NEW YORK (AP) — A jetliner that crash-landed in the Hudson River had lost power simultaneously in both engines after reaching an altitude of only 3,200 feet, the plane’s black box recorders revealed Sunday.

The details that emerged confirmed the harrowing circumstances under which the pilot of the US Airways flight carrying 155 people maneuvered the plane over New York City and safely into the water after striking a flock of birds Thursday afternoon.

“The captain makes radio call to ATC (air traffic control) calling mayday and reports that they hit birds, lost both engines and were returning to LaGuardia” airport, said Kitty Higgins, a National Transportation Safety Board member, releasing cockpit transmissions captured on flight data and voice recorders.

The wreckage of the Airbus A320 was moved by barge Sunday night to a New Jersey marina, where investigators planned to inspect the extent of the damage more closely.

Investigators already have seen significant damage to the tail and to compartments at the bottom of the plane that opened on impact, Higgins said.

Under a heavy snowfall, tugboats pulled the barge from a seawall a few blocks from the World Trade Center site on a 90-minute trip to the Weeks Marina in Jersey City.

The barge carrying the aircraft and another carrying a large crane arrived at a loading dock on the marina’s outskirts, not far from a site where BMW automobiles are unloaded and stored. Several fire trucks and Port Authority of New York and New Jersey police cars were at the site.

The search for the plane’s missing left engine is suspended until Tuesday because ice floes in the river make it too dangerous to put divers or special sonar equipment in the water, Higgins said.

She heaped praise on the flight crew, led by US Airways Capt. Chesley B. “Sully” Sullenberger, who spoke to NTSB investigators Saturday.

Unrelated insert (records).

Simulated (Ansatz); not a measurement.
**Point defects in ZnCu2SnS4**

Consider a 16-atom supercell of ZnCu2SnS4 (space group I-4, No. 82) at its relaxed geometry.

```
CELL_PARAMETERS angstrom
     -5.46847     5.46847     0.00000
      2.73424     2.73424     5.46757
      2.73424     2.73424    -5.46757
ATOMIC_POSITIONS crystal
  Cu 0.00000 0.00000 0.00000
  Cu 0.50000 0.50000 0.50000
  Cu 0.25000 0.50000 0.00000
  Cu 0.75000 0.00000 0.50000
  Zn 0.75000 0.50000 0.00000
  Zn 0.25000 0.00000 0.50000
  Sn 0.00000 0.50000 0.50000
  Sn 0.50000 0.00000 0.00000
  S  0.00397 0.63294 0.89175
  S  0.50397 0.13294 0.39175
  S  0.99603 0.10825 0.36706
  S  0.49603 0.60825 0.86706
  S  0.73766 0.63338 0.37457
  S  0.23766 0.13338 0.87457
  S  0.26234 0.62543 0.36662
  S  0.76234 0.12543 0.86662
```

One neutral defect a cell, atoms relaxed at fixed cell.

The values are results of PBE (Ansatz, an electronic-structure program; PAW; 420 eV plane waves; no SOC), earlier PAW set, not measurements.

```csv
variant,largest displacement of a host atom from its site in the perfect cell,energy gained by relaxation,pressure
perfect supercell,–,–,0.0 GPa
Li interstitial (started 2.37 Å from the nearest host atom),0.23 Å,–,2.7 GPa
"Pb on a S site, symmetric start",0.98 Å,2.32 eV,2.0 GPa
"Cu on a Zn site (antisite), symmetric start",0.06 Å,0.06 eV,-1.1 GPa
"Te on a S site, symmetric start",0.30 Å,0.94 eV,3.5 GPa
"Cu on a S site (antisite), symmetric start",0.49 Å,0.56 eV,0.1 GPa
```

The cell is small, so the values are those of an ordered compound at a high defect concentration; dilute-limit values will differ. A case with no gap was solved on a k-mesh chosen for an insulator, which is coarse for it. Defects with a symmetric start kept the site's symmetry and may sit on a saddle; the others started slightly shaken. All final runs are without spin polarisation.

“Miracles happen because a lot of everyday things happen for years and years and years,” she said. “These people knew what they were supposed to do and they did it and as a result, nobody lost their life.”

Sullenberger had been scheduled to give his first public interview on Monday morning to NBC “Today” show host Matt Lauer, but the appearance was canceled Sunday at the request of the U.S. Airline Pilots Association.

Stephen Bradford, president of the association, said he asked Sullenberger not to engage in any media activities because the pilots association has “interested party” status with the NTSB, which allows it to participate in the investigation.

Sullenberger released a statement deferring to the advice. “The Sullenbergers continue to thank their many well-wishers for the incredible outpouring of support,” the statement said.

The mayor of his hometown, Danville, Calif., said the pilot and his family were attending President-elect Barack Obama’s inauguration.

Mayor Newell Arnerich said Lorraine Sullenberger told city officials that the family would leave for the East Coast on Sunday. She and the couple’s daughters haven’t seen Sullenberger since he’s been hailed as a hero for saving the lives of all 155 on board.

The area where the barge was moored was closed to the public Sunday, but it attracted hundreds of residents and tourists, who snapped pictures of the plane wreckage.

Kelsey Higginbotham, a 20-year-old student at East Tennessee State University, peered at the crippled aircraft Sunday from behind police barricades.

She and a friend had been to Times Square, Central Park and the site of the World Trade Center, where nearly 2,800 people were killed in the Sept. 11 attacks. She said she was struck by the contrast between one disaster in which so many people died and another in which everyone survived.

“It’s a miracle,” she said. “I guess New Yorkers can’t take any more tragedy.”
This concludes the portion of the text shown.